The U.S. announced on Monday (local time) a diplomatic boycott of the Beijing Winter Olympics to be held in February. It was a diplomatic measure based on the judgment that defined the Chinese authorities’ crimes against humanity in Xinjiang as genocide. While New Zealand and others announced to join the boycott despite China’s open warning for countermeasures, the South Korean government is leaning to sending an Olympics diplomatic mission.
“The Biden administration will not send any diplomatic or official representation to the Beijing 2022 Winter Olympics and Paralympic Games,” said White House press secretary Jen Psaki on Monday. While athletes will travel to China, an official mission consisting of high-ranking government and political figures will not be sent to the opening and closing ceremonies. The press secretary said that genocide and crimes against humanity and other human rights abuses are ongoing in Xinjiang. “We will not be contributing to the fanfare of the Games,” she said.
The Biden administration practically asked its allies to join the boycott. State Department spokesman Ned Price said they will hear from more countries to join the boycott. New Zealand announced on Tuesday that its senior government representation will not be sent to the Beijing Olympics. The U.K., Australia, and Canada are expected to follow suit.

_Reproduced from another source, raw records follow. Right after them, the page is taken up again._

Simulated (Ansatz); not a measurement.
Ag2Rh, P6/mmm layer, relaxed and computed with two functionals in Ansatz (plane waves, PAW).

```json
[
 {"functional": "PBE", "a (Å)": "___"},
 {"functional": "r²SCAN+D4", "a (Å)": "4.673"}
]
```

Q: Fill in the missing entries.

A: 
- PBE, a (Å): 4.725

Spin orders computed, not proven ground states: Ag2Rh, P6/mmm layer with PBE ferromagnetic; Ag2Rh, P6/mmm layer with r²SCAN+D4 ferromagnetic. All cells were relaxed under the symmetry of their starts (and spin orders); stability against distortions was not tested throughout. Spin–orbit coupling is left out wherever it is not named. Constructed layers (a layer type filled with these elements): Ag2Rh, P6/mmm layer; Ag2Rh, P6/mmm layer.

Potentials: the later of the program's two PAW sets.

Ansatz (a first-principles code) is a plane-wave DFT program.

China strongly opposed and warned firm countermeasures. “Politicians calling for boycott the 2022 Beijing Olympics are doing so for their own political interests and posturing. It has no impact whatsoever on the Beijing 2022 to be successfully held,” Liu Pengyu, the spokesperson of the Chinese embassy in the U.S., said on Tuesday. “China will take resolute countermeasures against the U.S.’s dogmatic actions,” Zhao Lijian, the spokesperson for the Chinese Ministry of Foreign Affairs, said during a regular briefing on Monday.